Once we have a line of text from our file, we need to break it down into characters, the fundamental unit of text for our analysis. To do this we use a for loop, starting on line 29, that counts from 0 up to the length of our line. Using the index of our for loop, we can sequentially extract the characters from our line of text (line 30) using the String class’ substring method.

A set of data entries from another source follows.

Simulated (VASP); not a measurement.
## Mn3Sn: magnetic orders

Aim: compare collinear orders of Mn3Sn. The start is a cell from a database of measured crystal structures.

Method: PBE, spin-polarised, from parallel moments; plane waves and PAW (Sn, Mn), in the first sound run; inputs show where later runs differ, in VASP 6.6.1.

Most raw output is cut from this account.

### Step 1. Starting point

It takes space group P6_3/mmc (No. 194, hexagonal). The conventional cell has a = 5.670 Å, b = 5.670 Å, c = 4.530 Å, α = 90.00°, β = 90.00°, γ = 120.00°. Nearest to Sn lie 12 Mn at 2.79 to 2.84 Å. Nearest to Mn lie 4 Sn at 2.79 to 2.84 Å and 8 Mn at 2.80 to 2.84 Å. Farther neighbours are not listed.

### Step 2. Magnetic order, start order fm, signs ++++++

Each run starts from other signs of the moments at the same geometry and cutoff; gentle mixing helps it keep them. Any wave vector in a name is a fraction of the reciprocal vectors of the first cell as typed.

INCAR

We don’t want to count any random characters we come across; we’re only interested in letters. Line 33 of our program contains a simple Regular Expression to test our extracted character. The pattern [a-zA-Z] matches any lower or upper case character, but nothing else. If our character matches our regular expression, we want to include it in our frequency analysis, so translate the character to lower case (in case it was an upper case character), and increment our character frequency in the Hashtable (line 37). We increment this value by first retrieving the old value using our current character

freq.get(c)

adding 1

freq.get(c) + 1.0

and then inserting our incremented value back into the Hashtable

freq.put(c, freq.get(c) + 1.0)

The last step in our for loop keeps track of the total number of valid characters so far encountered.

Once we’re done with our file, having read each line and extracted each valid character, we need to calculate our character frequencies and print them out (lines 44 to 48).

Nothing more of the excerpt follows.